I’m not sure there’s quite as much available bandwidth as you’re thinking, since it tends to be tied up by allocating lanes to devices. For PCIe itself (ignoring protocol overhead):
PCIe3: ~1GB/s @ x1, ~2GB/s @ x2, ~4GB/s @ x4
PCIe4: ~2GB/s @ x1, ~4GB/s @ x2, ~8GB/s @ x4
AM4 has 20 expansion lanes from the CPU, usually arranged as x4 feeding an M.2 slot, and the rest funneled into either a single x16 graphics slot or a pair of slots that will run at x8 each. Then there’s an additional x4 feed to the chipset, which may create other PCIe slots but all multiplexed through the single x4 link.

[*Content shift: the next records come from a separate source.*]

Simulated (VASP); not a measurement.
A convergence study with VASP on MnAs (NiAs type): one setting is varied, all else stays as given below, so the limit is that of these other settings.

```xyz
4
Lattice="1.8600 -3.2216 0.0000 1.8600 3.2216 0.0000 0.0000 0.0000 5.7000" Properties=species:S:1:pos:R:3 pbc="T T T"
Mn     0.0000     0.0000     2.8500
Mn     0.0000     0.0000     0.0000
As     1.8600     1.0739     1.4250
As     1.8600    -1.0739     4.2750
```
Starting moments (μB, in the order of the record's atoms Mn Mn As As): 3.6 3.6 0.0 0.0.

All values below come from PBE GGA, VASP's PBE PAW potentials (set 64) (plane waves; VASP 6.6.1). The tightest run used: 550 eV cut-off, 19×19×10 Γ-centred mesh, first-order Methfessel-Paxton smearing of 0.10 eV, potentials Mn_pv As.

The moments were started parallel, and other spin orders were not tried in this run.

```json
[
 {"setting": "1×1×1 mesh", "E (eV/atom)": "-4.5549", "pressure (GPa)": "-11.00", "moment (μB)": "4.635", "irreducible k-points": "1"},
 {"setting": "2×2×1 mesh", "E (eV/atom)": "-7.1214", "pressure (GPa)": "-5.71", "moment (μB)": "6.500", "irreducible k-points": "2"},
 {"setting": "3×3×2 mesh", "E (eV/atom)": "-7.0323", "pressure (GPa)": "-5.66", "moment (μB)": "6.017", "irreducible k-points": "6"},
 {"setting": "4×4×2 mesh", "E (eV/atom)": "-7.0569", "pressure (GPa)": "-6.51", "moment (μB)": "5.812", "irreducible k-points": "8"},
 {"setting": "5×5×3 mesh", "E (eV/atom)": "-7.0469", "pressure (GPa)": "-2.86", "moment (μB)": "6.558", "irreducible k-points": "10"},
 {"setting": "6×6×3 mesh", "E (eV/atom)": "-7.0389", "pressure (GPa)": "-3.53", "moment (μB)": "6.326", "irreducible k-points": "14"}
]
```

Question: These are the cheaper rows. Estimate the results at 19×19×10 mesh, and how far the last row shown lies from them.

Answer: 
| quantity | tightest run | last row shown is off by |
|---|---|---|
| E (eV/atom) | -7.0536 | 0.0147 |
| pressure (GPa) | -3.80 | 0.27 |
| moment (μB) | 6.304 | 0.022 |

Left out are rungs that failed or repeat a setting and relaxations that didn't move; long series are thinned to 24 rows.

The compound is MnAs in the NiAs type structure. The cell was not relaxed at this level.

Fast NVMe is PCIe x4, and for each generation (PCIe3 and 4) there are NVMe devices that can come close to saturating it. So e.g. that ASUS 4x M.2 slot x16 card I linked earlier would pretty much put it at maximum unconstrained storage bandwidth for the entire system. Lower end NVMe might be closer to x2 in terms of bandwidth, but x1 would likely be bottlenecked on pretty much any of them — might as well use SATA instead at that point. Similarly, a single 10Gbps USB3.2 Gen 2 port requires an x2 link on PCIe3. (I haven’t seen any PCIe4 USB controllers yet.)
In this scenario I’d probably focus on optimizing for expansion of connection types instead of PCIe in general. So if you have x8 free, let’s see what could be done with a pair of x4 slots.
For USB, you could look for a card that has unconstrained individual controllers for each port. The idea is to take as much PCIe bandwidth as possible to feed some 10Gb/s USB3.2 Gen2 ports, and attach a good hub to each. Then you can connect USB devices to the hubs, and be able to handle a few without much in the way of bottlenecks.
Unfortunately I can’t find ideal hardware examples at the moment. For USB cards, this one is a PCIe3 x4 card but only makes use of x2 with a single controller, so not making the most of the available PCIe lanes, and this one is too big at x8. Sonnet’s other cards are all slower, but that 8-port has the kind of specs you’d need to look for in an x4 card: dual ASMedia controllers. There should be at least a couple options out there, just nothing I remembered to bookmark and I can’t recall any names at the moment.
For hubs, I only have this reference for USB4/TB4. USB4 by nature basically has USB3.2 Gen2 inside, so those will work just fine, but are also a bit overkill in this case. Again nothing else I remembered to bookmark, but the goal is to just find a solid USB3.2 Gen 2 hub.
The cards I mentioned can also do USB3.2 Gen2x2 20Gbps on the ports, but I don’t know if any of the hubs can. That would be an ideal combination in order to maximize aggregate bandwidth for the devices on each hub, although it would be fewer ports (and hubs) on the card before you’d hit the fully-loaded max bandwidth.
For direct storage, you could start with SAS as the base interconnect, but probably use SATA drives for cost. For example, a LSI2308-based card providing 8 SAS lanes would have a max of ~6GB/s across all of them, but in an x4 slot that would be down to ~4GB/s. They can be connected to individual drives directly, but you also have the option of using SAS expanders (same concept as USB hubs), either internally or in a separate chassis via the cards that have ports for external cabling. Combine a bunch of relatively slower SATA drives with software RAID, and you could make the most of the bandwidth in aggregate. For more on these components, I’d suggest this YouTube channel.
Of course this still requires picking up a good x8 to x4/x4 bifurcation card somewhere, and your BIOS to have a bifurcation option that covers the slot. If you don’t need the SATA connectivity, then maybe that single x8 USB card would cover enough.
Both of these approaches still require some investment, but they still allow low cost end devices, so it might work out better from that standpoint.
Not sure any of this really addresses what you’re aiming for, but maybe there’s at least one useful idea in here.